WEbook Launches Collaborative Book-Writing Site
By Lynn Andriani -- Publishers Weekly, 4/4/2008 9:54:00 AM
A new Internet start-up is hoping to do for novel writing what American Idol did for music and what Wikipedia did for information. The online platform WEbook launches today, and will attempt to lure authors, editors and writing groups to collaboratively create written works, and vote on which ones should be published. WEbook takes community-sourced content and publishes it in a range of formats, including e-books and paperbacks. The company is backed by Greylock Partners Israel and a number of individual investors.
WEbook recruited members for its alpha testing phase in August, culling MFAs and writers who’d had some publishing success. There are now 750 members and membership is free. Within the site, there are dozens of (mostly nonfiction) subject areas where members can start writing. Members can designate their work as “private,” which allows them to keep the rights and share it only with their friends, or make it “public,” which is where WEbook makes its money: if a book garners enough votes from the WEbook community, WEbook copyedits, typesets and publishes the book, giving the author and contributors a 5% royalty on sales. President Sue Heilbronner mentioned the possibility of secondary revenue streams deriving from a marketplace to connect writers with agents.

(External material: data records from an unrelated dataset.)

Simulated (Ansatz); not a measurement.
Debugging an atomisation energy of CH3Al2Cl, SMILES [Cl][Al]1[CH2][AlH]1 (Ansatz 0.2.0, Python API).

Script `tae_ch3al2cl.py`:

WEbook’s first book was published this month: Pandora, a thriller novel with 17 authors. The book is available in paperback for $13.99 and an e-book for $9.99 and is sold on WEbook’s site and Amazon, where it is printed as POD, via BookSurge. The first four chapters are available free via mobile phone by texting “WEbook” to 41411or by visiting the site from any web-enabled mobile device.
WEbook has 11 employees and is based in Bethesda, Md., with a development team in Mountain View, Calif.